Chapter 5, Problem 2SP

A Ferris wheel with a radius of 15 m makes one complete rotation every 12 seconds.

1. a. Using the fact that the distance traveled by a rider in one rotation is 2πr, the circumference of the wheel, find the speed with which the riders are moving.
2. b. What is the magnitude of their centripetal acceleration?
3. c. For a rider with a mass of 50 kg, what is the magnitude of the centripetal force required to keep that rider moving in a circle? Is the weight of the rider large enough to provide this centripetal force at the top of the cycle?
4. d. What is the magnitude of the normal force exerted by the seat on the rider at the top of the cycle?
5. e. What will happen if the Ferris wheel is going so fast that the weight of the rider is not sufficient to provide the centripetal force at the top of the cycle?

To determine

The speed at which the riders are moving.

Answer to Problem 2SP

The speed at which the riders are moving is $7.85\text{ m/s}$.

Explanation of Solution

Given Info: The radius of the Ferris wheel is $15\text{ m}$ and the period of the rotation of the wheel is $12\text{ s}$.

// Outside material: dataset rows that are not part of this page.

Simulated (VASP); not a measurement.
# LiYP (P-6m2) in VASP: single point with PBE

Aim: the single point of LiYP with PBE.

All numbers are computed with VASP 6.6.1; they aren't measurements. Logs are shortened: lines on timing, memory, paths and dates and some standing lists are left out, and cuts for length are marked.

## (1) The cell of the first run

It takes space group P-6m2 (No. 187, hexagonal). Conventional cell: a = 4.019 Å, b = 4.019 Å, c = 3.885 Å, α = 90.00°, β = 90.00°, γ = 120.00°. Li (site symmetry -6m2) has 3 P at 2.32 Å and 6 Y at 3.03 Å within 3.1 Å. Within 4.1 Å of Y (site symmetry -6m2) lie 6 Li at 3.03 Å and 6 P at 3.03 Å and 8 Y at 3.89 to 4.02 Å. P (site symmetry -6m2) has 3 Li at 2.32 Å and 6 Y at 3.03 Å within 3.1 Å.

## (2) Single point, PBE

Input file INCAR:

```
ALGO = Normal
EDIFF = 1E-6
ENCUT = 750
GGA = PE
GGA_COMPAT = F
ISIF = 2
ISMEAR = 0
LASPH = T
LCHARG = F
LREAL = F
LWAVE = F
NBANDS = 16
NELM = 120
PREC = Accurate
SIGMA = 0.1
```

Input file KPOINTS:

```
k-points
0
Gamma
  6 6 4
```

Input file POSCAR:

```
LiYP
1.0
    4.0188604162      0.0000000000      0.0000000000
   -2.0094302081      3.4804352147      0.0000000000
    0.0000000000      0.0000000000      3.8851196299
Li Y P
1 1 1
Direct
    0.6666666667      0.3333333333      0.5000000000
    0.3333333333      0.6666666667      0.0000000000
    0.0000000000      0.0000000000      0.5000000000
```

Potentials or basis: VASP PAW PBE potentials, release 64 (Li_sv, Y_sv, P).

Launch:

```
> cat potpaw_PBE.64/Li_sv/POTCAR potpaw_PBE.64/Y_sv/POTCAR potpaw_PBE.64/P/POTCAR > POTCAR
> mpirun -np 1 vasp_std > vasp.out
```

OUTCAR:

Write the equation for the speed.

$v=\frac{D}{t}$

Here,

$v$ is the speed of the riders

$D$ is the distance travelled

$t$ is the time taken

Rewrite the above equation for the riders in the Ferris wheel.

$v=\frac{2\pi r}{T}$

Here,

$r$ is the radius of the wheel

$T$ is the time period of rotation of the wheel

Substitute $15\text{ m}$ for $r$ and $12\text{ s}$ for $T$ in the above equation to find $v$.

$\begin{array}{c}v=\frac{2\pi \left(15\text{ m}\right)}{12\text{ s}}\\ =7.85\text{ m/s}\end{array}$

Conclusion:

Thus the speed at which the riders are moving is $7.85\text{ m/s}$.

To determine

The magnitude of centripetal acceleration.

Answer to Problem 2SP

The magnitude of centripetal acceleration is $4.11{\text{ m/s}}^2$.

Explanation of Solution

Given Info: The radius of the Ferris wheel is $15\text{ m}$.

Write the equation for centripetal acceleration.

$a=\frac{v^2}{r}$

Here,

$a$ is the centripetal acceleration

Substitute $7.85\text{ m/s}$ for $v$ and $15\text{ m}$ for $r$ in the above equation to find $a$.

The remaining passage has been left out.